User Guide (Version 1.18)

Text-to-Speech Gem Implementation Details

This topic provides information about the Text-to-Speech Gem's runtime speech generation, resources, TextToSpeech component, and troubleshooting.

Runtime Speech Generation

In runtime speech generation, the game client invokes the synthesized speech API to generate speech. For improved performance, the game client checks two levels of cache to see if the speech is available locally before it invokes the Amazon Polly service. The following diagram illustrates this process.

        Speech generation workflow

If the speech files are not available locally, Amazon Polly generates the speech files, stores them in an Amazon S3 bucket, and provides the client with a presigned URL to the bucket location. The client downloads the files and uses Wwise to play the speech audio. The SpeechComponent uses the speech mark files to perform lip synchronization by calling the SimpleAnimationComponent, which plays the associated animations.

Resource Group

A Text-to-Speech Gem resource group contains the following resources.

SpeechLibTable (DDB table) – A DynamoDB table that stores the speech lines and metadata for the characters in the characterdefs resource.

characterdefs (Amazon S3 bucket) – An Amazon S3 bucket that contains .json character definition files. A character is a logical grouping of settings (including language and voice) that is referenced when using Amazon Polly on data submitted to SpeechLibTable.

Service API - An Amazon API Gateway that the game client interacts with. Only two API operations are accessible by game clients: one for generating speech audio, and one for generating speech marks for lip synchronization. The remaining API operations are accessible only from the Cloud Gem Portal and generate speech on Amazon Polly. To avoid generating text-to-speech content at run time, you can add the speech files to your game's asset directory. For a listing of service API operations, see Text-to-Speech Cloud Gem Service API Reference.

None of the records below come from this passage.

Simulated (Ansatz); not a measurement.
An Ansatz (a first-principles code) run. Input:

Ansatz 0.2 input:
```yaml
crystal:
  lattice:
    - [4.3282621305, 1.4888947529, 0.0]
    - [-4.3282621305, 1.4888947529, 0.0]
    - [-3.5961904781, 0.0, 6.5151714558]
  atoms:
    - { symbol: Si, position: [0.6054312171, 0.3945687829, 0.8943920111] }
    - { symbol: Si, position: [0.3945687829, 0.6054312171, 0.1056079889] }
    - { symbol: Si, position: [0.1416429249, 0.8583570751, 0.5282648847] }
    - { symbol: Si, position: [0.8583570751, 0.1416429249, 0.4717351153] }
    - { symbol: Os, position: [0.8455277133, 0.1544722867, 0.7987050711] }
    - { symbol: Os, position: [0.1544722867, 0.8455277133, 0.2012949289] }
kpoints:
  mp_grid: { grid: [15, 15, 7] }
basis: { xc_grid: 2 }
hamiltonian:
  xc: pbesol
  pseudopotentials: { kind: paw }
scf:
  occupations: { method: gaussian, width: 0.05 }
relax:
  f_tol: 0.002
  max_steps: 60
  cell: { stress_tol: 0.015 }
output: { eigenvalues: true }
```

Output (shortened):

ttscache – An Amazon S3 bucket that holds all previously generated speech from Amazon Polly. All speech generation requests check for a matching file in this cache before they call the Amazon Polly service.

PackageVoiceLines – This Lambda function puts a list of speech lines from SpeechLibTable into a .zip file so that it can be downloaded. The .zip file also contains mappings of characters to Amazon Polly voices. The file is put into an Amazon S3 bucket named packagedvoicelines.

TextToSpeech Component (TextToSpeech.h)

The TextToSpeech component takes input text, converts it to an audio file, optionally creates a speech marks file, and calls TextToSpeechPlaybackBus to start playback and lip synchronization.

The component has two functions that generate text to speech: ConvertTextToSpeechWithoutMarks and ConvertTextToSpeechWithMarks.

After Amazon Polly returns the requested speech, the TextToSpeech component calls the TextToSpeechPlaybackBus to notify other components or scripts that the requested files are available.

The SpeechComponent (SpeechComponent.h) implements the TextToSpeechPlaybackBus::Handler, which handles audio playback and lip synchronization.

The CloudGemTextToSpeechClientComponent (CloudGemTextToSpeechClientComponent.h) enables the client to communicate with the AWS infrastructure and services.


Starting in version 1.12, Lumberyard uses Animation Editor to implement lip synchronization. For details, see Lip Synchronization with EMotionFX.

Text-to-Speech Troubleshooting Features

The Cloud Gem Portal REST Explorer and Log tabs offer troubleshooting capabilities.

        REST explorer and logging features

For information about the paths that you can use in REST explorer, see Text-to-Speech Cloud Gem Service API Reference.